Very many authoritive sources agree on this issue. It is in response to the submissions of all these people that we have broadened the concept of our Bill to provide for the two other purposes I have mentioned: the ending of discrimination against illegitimate children and the broadening of the category of children who may be adopted.
It is important to add that this Bill will not in any way undermine the family because Clause 3 of Part II states quite clearly:
The State acknowledges the family as the social unit best fitted to provide the continuity of care essential to the upbringing of a child. Where, however, the welfare of the child requires it, whether by reason of the death of the parents, or by reason of their unwillingness, neglect or inability to discharge their parental duties, the State shall supply the place of the parents by appropriate means, which may include the enactment of laws providing for the transfer of parental rights to substitute parents.
We acknowledge the family as the social unit best fitted to provide the continuity of care essential to the upbringing of the child.
There is at present a shortage of children for the number of prospective adoptive parents eager to provide the security, warmth and comfort of an intimate caring family relationship in full adoption. At the same time, a considerable number of children are condemned to institutions or the lesser security of fosterage, excellent though fosterage is in many instances.
The present situation is ludicrous. It is ridiculous. It can be resolved by the passage of this Bill. The Bill is not narrow. It is well rounded. It secures the rights of children as well as alleviating the immediate problems. It is an appropriate measure as we approach International Children's Year.

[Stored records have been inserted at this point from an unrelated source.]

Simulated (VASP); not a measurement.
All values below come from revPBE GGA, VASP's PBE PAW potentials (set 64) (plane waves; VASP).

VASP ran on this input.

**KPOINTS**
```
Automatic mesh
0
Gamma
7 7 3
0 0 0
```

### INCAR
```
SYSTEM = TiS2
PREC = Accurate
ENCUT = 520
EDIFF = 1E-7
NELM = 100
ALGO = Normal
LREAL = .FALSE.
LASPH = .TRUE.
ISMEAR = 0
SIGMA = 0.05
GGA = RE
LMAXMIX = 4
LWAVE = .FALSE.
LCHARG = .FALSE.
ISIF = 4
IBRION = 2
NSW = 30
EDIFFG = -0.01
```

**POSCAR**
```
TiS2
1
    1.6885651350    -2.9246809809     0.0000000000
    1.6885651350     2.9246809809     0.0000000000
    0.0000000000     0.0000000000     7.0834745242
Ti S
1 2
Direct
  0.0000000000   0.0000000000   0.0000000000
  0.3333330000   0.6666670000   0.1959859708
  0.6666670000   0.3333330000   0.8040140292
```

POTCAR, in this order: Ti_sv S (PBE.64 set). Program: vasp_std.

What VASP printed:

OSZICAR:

It is the duty of the Government to protect and vindicate the rights of children. In the 15 months they have been in office they have been totally negligent in that area. It is also the duty of the Government to allay the fears of the adoptive parents throughout this State. By accepting this Bill, with its framework for reform in the two areas of adoption and illegitimacy, they will be bringing to an end a great deal of human suffering in this country. They will also be clearing the way for further legislative reform in the area of child welfare without fear of constitutional challenge.
I confidently recommend the Bill to the House.